To prevent hypothermia, choose clothing and equipment carefully. Rain clothes should protect against wind-driven rain and cover all body parts. Wool and some synthetic fabrics will retain heat when wet; cotton does not retain heat when wet and can contribute to body chill.
• Altitude sickness occurs at high altitudes, where the air contains less oxygen than at sea level. Victims of altitude sickness should stop and rest, breathe deeply and slowly return to lower elevations. Reduce the chance of being affected by altitude sickness by spending a day at altitude to become acclimated before performing any strenuous activity. Drink extra fluids at high elevations to avoid dehydration.
• Exhaustion may occur when a member of a group is trying too hard, but is embarrassed to ask the group to move more slowly. A good principle of back country travel is to move slowly, rest often, and drink and snack frequently to restore energy.

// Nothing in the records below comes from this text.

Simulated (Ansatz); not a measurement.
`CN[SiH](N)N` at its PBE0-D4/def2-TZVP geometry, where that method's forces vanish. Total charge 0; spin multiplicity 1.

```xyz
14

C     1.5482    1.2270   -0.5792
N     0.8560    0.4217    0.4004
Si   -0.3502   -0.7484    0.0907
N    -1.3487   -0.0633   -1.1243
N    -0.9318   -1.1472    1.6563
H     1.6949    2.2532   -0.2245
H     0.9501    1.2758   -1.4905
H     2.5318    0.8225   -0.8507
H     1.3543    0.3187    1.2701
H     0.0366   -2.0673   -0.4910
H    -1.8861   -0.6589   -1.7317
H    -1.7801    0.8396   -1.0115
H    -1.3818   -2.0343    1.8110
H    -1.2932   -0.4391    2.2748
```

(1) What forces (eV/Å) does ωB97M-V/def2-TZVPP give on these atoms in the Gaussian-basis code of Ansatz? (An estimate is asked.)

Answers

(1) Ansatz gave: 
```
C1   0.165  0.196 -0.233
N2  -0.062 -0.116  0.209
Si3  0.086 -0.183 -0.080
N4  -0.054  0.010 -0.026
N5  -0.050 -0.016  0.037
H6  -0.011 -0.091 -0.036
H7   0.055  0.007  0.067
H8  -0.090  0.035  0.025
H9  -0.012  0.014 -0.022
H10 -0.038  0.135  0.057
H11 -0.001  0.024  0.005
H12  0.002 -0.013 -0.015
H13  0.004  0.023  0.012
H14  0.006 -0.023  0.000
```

• If you become lost, stay calm and don’t panic. Use your head and not your legs to figure out where you are. Carry a police whistle and small mirror for emergency use. Three of anything (shouts, whistle blasts, flashes of reflected light from a mirror) are signs of distress.
• Avoid setting up camp near rodent burrows. Flea bites can transmit the bubonic plague.
• When encountering travelers with horses or pack stock, move off the trail on the uphill side and allow them to pass. Horses are easily frightened and have the right-of-way on trails.